At ABB Measurement Products, global product line manager for recording and control Martin Binney deals with the type of business which has grown organically over time, rather than with larger operations boasting their own centralised control systems. “But, for a relatively modest investment, smaller manufacturers can have access to the same level of data recording, and so protect themselves from a traceability standpoint,” he says.
Traceability (Return to top)
Up to 24 inputs from connected measurement devices are available with ABB’s RVG 200 paperless recorder, says Binney. “This can record temperatures linked to specific batches, or temperature and pressure in a retort, for example. This is the next step up from the PLC. Increasingly, manufacturers are linking these devices with PLCs to do the data recording job.”
Paul Griffin, business development director at German-based software company CSB-System International, agrees with Binney that traceability and the ability to link product with a given batch and specific process parameters is more important to most UK food manufacturers than any centralised control function.
“For instance, one customer couldn’t distinguish between product supplied to two main retailers,” Griffin reports. “So, in the event of a recall from one retailer, it had to recall product from the other, too. Another customer was ‘losing’ tonnes of raw material. It might have been due to poor record keeping, or it might simply have reflected poor yield. We tend to come into companies on the back of problems like that.”
In terms of capability, CSB can integrate its technology with ERP or other enterprise-wide systems. “But in the UK, we’ve done a lot of telephone research in the food and drink sector,” says Griffin. “A huge number of companies still operate spreadsheet systems, paper-based on the factory floor, or a concoction of legacy systems. They may be measuring OEE in packing, if they’re lucky, but very rarely on the process side.”
Even where there is a manufacturing execution system (MES), its sophistication may be more apparent than real, says Griffin. “Some people say they can extract MES data from the line, when in fact, any correction has to be manually entered.”
As with Siemens’ example at Kinnerton, he says that any new layer of control has to interface successfully with existing systems, “even if the result is never going to be perfect”. For instance, CSB line control software has been installed in several large meat and poultry plants in Russia. “A single input-output system may have to interface with legacy equipment from half a dozen suppliers,” says Griffin. “We extend line control through processing and packaging, since this is the only way to provide full traceability.”
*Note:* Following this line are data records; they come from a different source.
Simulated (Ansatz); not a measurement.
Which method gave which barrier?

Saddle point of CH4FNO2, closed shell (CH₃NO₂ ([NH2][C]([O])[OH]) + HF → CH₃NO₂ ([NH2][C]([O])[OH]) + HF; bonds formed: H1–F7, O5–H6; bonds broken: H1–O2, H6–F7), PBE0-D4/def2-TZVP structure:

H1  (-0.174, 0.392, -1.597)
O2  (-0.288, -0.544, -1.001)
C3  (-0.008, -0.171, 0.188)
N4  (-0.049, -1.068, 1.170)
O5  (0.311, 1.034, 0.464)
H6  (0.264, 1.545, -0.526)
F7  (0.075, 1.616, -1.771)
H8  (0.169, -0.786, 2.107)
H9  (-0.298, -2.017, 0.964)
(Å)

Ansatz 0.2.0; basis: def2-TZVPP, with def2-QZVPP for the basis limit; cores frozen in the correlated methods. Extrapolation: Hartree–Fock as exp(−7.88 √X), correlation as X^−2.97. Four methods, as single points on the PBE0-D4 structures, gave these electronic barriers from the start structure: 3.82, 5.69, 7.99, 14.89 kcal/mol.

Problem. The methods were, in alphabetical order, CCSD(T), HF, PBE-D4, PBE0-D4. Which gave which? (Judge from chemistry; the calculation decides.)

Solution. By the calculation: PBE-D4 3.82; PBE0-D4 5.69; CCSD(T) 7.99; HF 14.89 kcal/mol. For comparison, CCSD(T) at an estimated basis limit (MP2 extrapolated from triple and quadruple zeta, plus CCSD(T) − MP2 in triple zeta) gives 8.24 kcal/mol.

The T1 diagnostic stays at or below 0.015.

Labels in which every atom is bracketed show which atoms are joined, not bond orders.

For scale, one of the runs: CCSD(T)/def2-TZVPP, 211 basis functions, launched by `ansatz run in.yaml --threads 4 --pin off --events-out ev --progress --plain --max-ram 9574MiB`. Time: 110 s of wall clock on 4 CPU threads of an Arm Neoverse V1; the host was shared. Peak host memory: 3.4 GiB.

No uniform picture (Return to top)
Of course, it would be wrong to paint a uniform picture of an industry floundering in its effort to control the uncontrollable, and in the process throwing good money after bad.
Siemens quotes the example of Thatchers Cider. The family business has just opened a new £3M building on its Somerset site with two filling lines. “They’ve identified that they want to grow both in the UK and via export,” says Thornhill. “They want higher-tech equipment and control, but using effectively the same operator skill set.”
Because it is looking 10 years forward, and factoring in the possibility of continued growth, Thatchers is taking a modular approach to the new installation, Thornhill adds.
But even for today’s start-ups which are unable to predict patterns of growth, the option of integrated control is looking less elusive. As Omron suggests, open standards are gaining momentum. And Walker explains that end users are increasingly resisting any attempt by OEMs to lock them into closed, proprietary software.
Thornhill points to the Organisation for Machine Automation and Control (OMAC), which has been trying to establish international open standards. OMAC brings together technology providers, OEMs and end users such as Nestlé. But he admits, it remains “a small club”.
As a further example of convergence, Siemens has its own Optimised Packaging Line initiative, which aims to standardise communications across multiple OEMs in this area.
To what extent this type of initiative will include and favour the smaller end user remains to be seen.